Clearly the two-year work of the Falmouth Facilities Planning Committee is complete. Its recommendation for the most expensive of 10 known options to build no less than Falmouth’s third “town center” is on the table. However, the work of the Town Council, and the thousands of other taxpayers just began on Aug. 9.
With a potential for 13 options by Aug. 23, the council should give due consideration to more than one choice on a June or November 2011 referendum. To slam the most expensive option or a variation thereof on this November’s ballot and an uneducated electorate is to abdicate civic responsibility and dignify the charrette charade as legitimate.
This is a town of 8,800 registered voters and a few thousand more taxpayers. Contrast the number of people not “in the know” to the 347 “votes” (not voters) who moved the most expensive of 13 potential options to the brink of referendum. Consider that 67 of the 95 people who attended the second public forum had attended the first; 54 who answered the online survey reported that they had attended the first public hearing, and 171 people of the 482 who completed the first online survey reported that they had completed the second.

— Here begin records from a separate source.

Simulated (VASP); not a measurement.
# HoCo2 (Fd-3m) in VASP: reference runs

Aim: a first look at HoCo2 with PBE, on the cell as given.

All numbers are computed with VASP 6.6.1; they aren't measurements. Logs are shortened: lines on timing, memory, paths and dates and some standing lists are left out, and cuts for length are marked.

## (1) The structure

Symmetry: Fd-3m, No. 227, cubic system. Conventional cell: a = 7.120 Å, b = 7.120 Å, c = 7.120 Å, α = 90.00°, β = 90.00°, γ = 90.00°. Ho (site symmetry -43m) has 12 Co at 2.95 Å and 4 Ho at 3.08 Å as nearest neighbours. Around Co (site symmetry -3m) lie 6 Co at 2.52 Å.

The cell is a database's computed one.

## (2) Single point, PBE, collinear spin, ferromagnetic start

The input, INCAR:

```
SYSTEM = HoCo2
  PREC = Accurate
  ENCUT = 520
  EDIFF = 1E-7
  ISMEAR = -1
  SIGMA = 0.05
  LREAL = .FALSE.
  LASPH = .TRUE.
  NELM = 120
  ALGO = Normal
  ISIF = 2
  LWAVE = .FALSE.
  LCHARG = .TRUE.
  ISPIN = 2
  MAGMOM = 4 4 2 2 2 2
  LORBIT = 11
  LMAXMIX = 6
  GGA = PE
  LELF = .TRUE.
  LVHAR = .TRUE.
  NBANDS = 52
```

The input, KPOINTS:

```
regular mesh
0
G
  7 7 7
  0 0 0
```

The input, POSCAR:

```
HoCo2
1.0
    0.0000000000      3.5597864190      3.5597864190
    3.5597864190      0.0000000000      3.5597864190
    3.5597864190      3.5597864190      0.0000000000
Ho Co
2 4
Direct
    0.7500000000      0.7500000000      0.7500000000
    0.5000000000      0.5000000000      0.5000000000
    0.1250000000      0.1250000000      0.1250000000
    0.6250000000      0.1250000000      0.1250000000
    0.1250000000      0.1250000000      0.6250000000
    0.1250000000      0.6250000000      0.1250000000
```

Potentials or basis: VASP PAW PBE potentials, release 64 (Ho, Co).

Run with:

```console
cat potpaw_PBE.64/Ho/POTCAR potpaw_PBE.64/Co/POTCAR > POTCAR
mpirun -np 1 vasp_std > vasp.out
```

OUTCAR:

The citizen petition drive to date represents hundreds of individual taxpayers asking the council to postpone the referendum. Most want more time to understand what is happening and what the options are. All want to cast an informed vote. They are simply missing the facts, and they want time to debate.
Time means more than one public meeting at the tail end of the best summer in recent memory, when most people are away enjoying the last few days. The complex array of “facts” just became available, but the Aug. 9 workshop revealed that the numbers for improving Town Hall and expanding the library on-site deserve review. The council was recently made aware that one contractor has estimated $450,000 (not $2 million) will cover improvements at Town Hall.
A spontaneous presentation by the library board chair not only supports the long-standing contention that $3.8 million is a years-old estimate, but also that the library cannot articulate a clear and concise needs assessment. Its “space requirements” are based, in part, on a 2003 study that has little relevance to today’s “book world” in which hard covers, like brick-and-mortar video stores, are going the way of the passbook savings account.
If indeed, the Russell Room is not adequate to host 150 children, then the “cost” to taxpayers of summer reading events at any Falmouth school library would be the gas money needed for the librarian to drive to the “other town center” site on Woodville Road.
Which brings us to a favorite irony: the need for a(nother) town center, in addition to the seasonal Woodville campus; the West Falmouth shopping center now being outfitted with sidewalks; and, the most charming of them all, the Falmouth Memorial Library, juxtaposed to the ball fields, American Legion, cinema, hockey rink and stores. Expanding that existing footprint would be logical and cost-efficient, and preserve a historic building for the cost of just one lunch.
So, bring on the scare tactics. They don’t scare us. A rational, well-informed decision by taxpayers can (and we hope will) be made in an unrushed, thoroughly vetted and timely fashion in June.
Falmouth residents Lisa Preney and Dave Libby, a former town councilor, are coordinators of Falmouth Citizens for Sound Choices.